Akiba Israel Wertheimer
Akiba Israel Wertheimer | |
---|---|
Title | Chief Rabbi |
Personal | |
Born | Jacob Viktor Wertheimer 1778 |
Died | 20 May 1836, age about 57 |
Religion | Judaism |
Nationality | Prussian, Danish |
Parents |
|
Jewish leader | |
Successor | Jacob Ettlinger |
Akiba Israel Wertheimer (1778–1835) was the first Chief Rabbi of Altona and Schleswig-Holstein.[1]
Life[]
Akiba (or Ekiva or Akiva) Wertheimer was born in Wrocław, Prussia in about 1778. His father was Torah scholar Avigdor Wertheimer (died 1826). Akiba went to the Talmudic academy of Akiba Eger in Mirosławiec, which was one of the most important in the region.

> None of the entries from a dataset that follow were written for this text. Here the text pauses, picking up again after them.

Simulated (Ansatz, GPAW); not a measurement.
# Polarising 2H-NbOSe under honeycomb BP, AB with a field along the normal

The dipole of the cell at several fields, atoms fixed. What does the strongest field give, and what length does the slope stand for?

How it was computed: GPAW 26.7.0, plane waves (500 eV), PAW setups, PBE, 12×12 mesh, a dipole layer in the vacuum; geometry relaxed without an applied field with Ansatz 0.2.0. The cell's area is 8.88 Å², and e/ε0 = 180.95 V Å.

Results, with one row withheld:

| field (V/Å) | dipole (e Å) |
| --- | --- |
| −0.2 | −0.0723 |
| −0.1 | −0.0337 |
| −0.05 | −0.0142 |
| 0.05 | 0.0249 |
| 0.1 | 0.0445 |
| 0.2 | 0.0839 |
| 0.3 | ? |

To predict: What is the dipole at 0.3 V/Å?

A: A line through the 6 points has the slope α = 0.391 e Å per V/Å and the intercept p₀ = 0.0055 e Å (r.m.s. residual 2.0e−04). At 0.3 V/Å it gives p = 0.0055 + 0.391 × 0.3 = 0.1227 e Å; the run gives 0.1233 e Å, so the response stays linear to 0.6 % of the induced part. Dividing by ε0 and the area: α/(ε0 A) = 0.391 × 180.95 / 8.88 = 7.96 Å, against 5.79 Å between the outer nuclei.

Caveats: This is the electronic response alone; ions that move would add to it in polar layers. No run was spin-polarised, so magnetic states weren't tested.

He came with his parents to Altona, now a suburb of Hamburg but which was then an independent city under the administration of the Danish monarchy, where in 1805 he was a Melamed (teacher of Torah and Talmud school). In 1806 he was appointed Rabbi in Moisling and Lübeck. Due to the expulsion of the Jews in Lübeck and poverty in the Moisling Jewish community, in 1816 he moved to Altona where he remained until his death.
In 1819 he opposed the Hamburg-based reformers of Judaism and banned the use of the Jewish prayer book in the German language.[2]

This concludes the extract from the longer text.